THERE WAS A time when civil servants in India dispensed justice on horseback, and effectively at that. From ‘settling’ land revenue to writing ‘famine codes’, virtually everything an administrator could think of was done by the colonial bureaucracy. A Malcolm Darling could devise ways to do something for peasants in the Punjab while a Richard Temple handled famine in Bengal. Those ideas became outdated in the 20th century. But that doesn’tmatter. The Indian Administrative Service (IAS), anchored in a time- warp, continues plodding along. The empathy and efficiency vanished a long time ago.
That may change soon. The Narendra Modi Government plans to hire 50-odd civil servants—to be placed on a par with the regular civil servants—at the director, joint secretary and additional secretary levels. The recruitments, to be made through the NITI Aayog, will be for what are called ‘flexi-pool’ posts. In the previous Modi Government, a tentative beginning was made by recruiting 10 joint secretaries through the Union Public Service Commission (UPSC). It was probably the boldest experiment in civil service reform after many decades.

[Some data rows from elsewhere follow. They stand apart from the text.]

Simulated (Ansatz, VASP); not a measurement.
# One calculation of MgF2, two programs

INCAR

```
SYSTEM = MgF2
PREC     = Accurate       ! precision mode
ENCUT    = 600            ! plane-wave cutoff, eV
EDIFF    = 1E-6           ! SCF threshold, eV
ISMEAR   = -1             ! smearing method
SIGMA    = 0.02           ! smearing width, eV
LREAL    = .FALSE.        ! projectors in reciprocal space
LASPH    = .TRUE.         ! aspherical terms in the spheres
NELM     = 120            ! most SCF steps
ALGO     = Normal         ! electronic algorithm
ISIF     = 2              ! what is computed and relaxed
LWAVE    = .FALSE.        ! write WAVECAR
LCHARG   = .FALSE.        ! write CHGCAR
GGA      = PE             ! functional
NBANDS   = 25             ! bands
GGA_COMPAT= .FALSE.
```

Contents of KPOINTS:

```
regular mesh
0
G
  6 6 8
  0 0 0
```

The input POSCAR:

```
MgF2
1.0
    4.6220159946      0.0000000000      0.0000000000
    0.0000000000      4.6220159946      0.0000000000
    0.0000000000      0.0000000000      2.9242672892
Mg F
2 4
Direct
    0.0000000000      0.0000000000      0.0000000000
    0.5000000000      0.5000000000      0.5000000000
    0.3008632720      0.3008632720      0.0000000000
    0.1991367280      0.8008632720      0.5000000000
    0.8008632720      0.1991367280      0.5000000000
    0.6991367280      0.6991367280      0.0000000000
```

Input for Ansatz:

A big reason for getting ‘fresh blood’ in the civil service is that governance is now too complex a task to be handled by generalist civil servants. By 1990s, it became obvious that ministries like finance could not be handled by IAS officers who had risen up the ranks merely on the basis of seniority. At that time, economists like Montek Singh Ahluwalia and later Vijay Kelkar were brought in as finance secretaries. An effort was also made to allow IAS officers opportunities for academic training so that they could man positions in such ministries.
That experiment worked. Now, however, a finance ministry-like situation is to be found in virtually all departments. From sanitation to drinking water and from housing to trade negotiations, each task has become too specialised for a civil servant who has spent a lifetime in dozens of departments. This is not the old specialist versus generalist debate anymore: the barriers between specialists and generalists don’t exist. One simply has to be a specialist or a domain expert to deliver in any area.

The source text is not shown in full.